Who could build such a vast fleet of spaceships? Oh, let's say in the West it was a joint venture of the National Geographic Society, the Gates Foundation (can't sell Windows if humanity is extinct, can you?), and Fox. (Fox got in by selling the ad rights to a yet-to-be-produced series called "When Space Colonies Go Bad." Check your local listings.)
The government of China, of course, accepted the responsibility for migrating its vast population upon its own shoulders; in 2250, Chairman Ken (China having become surprisingly Westernized in the past couple of centuries) proclaims the Great Leap Upward, and they start building Little Red Spaceships in low Earth orbit.
Improbable? Of course. Impossible? Probably. But remember that the fundamental purpose here is to establish a setting in which stories can be told. Maybe the number of people who got off the Earth is a lot smaller than 2 billion. Maybe it's more like 2 million, which would only require 10,000 spaceships, which is a hell of a lot easier to imagine. But whether you go with the high or the low figure, it's just plausible enough to make the reader, or watcher, or whatever go "Oh, okay, that's all right then, now get on with the stories."

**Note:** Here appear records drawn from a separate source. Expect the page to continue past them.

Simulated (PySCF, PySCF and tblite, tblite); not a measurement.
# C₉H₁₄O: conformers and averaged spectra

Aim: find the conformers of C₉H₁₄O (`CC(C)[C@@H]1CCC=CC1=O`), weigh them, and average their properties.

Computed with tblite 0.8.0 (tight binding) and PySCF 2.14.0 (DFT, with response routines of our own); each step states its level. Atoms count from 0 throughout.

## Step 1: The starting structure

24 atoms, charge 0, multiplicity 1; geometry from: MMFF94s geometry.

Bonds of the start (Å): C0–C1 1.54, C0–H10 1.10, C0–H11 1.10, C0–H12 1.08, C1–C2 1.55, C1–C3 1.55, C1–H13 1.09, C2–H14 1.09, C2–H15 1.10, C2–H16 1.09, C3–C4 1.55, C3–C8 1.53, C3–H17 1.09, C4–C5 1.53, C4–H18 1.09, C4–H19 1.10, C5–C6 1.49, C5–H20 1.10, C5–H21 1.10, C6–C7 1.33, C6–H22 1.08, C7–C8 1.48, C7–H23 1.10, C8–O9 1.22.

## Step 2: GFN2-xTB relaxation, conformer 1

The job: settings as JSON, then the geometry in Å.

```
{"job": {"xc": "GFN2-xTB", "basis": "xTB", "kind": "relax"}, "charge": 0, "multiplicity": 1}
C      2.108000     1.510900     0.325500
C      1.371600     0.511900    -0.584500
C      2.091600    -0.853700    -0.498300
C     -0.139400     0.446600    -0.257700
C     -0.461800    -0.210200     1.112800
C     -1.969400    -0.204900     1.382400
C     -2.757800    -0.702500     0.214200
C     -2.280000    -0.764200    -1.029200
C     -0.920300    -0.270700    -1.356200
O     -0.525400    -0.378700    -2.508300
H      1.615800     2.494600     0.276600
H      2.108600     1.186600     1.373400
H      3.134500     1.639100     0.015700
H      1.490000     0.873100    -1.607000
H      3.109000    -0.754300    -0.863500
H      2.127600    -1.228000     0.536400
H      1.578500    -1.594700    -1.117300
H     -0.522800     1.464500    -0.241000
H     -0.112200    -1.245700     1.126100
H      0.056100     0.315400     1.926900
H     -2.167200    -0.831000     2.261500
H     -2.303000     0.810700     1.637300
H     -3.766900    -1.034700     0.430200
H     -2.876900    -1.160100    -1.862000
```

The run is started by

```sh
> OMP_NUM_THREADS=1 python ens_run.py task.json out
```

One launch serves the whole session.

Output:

Re:Just my opnion, but... (Score:5, Funny)
The most recent episode took Serenity and crew into the core system. They were in a city that could have been Trantor or Corsicant, or whatever that city was that Bruce Willis lived in, in The Fifth Element. Totally high tech, and well done fx for tv.
The outer planets, where most of the shows take place, is relatively dirt-poor fringe-folk. They are the beaten enemy of a civil war. Mostly second class citizens of the government. It's like the difference between New York City and some unnamed village in Afghanistan. In that context, it makes good sense.
Weren't Luke's aunt and uncle water farmers on Tatooine? For a space opera, that was pretty low tech.
Re:Just my opnion, but... (Score:2, Insightful)
That bitch is about five months out of date. Before the show debuted, lots of know-it-alls were comparing it to Outlaw Star. Since the show's been on, the only people to draw that comparison have been people who've never watched Firefly.
Complain all you want, but at least make a passing effort to stay up-to-date.
Re:Just my opnion, but... (Score:3, Funny)
Re:Just my opnion, but... (Score:3, Funny)
New TV shows are actually rehashing old plots?
Oh the travesty!
Re:I dunno... (Score:3, Insightful)
what kind of logic are we using these days to judge shows that are put on in an ass backwards way from how they were intended then we get pissed cause they don't equal our expectations for what entertainment should be?
Re:I dunno... (Score:2)
Re:I dunno... (Score:4, Insightful)
Babylon 5 was mostly ass but for some reason people seem to think its the best sci-fi in years.
so what do you classify as being great sci-fi? what would be the general flow of a good sci-fi show?
Star Trek mostly sucks ass week after week but we've managed to let that go on for decades. So, Mr. Producer what's a great sci-fi story for TV? You've got so many great ideas then pitch your show.
Re:I dunno... (Score:2)
Re:I dunno... (Score:2)
Re:I dunno... (Score:3, Informative)
Re:Time slot to blame (Score:2)
I hate Firefly with a passion, it wouldn't have done well in any time slot, but that slot sucks for any show.
Re:and they cancelled Dark Angel for it too... (Score:2)
Re:and they cancelled Dark Angel for it too... (Score:3, Funny)
True, kind of. That young lady definitely had the best ass on television at the time, but that, by itself, somehow wasn't enough to hold my attention. I suspect it's because I knew this was a network-- Fox, yeah, but a network nonetheless-- and the chance for a glimpse of thong or, bless my stars, of butt cleavage was precisely zero.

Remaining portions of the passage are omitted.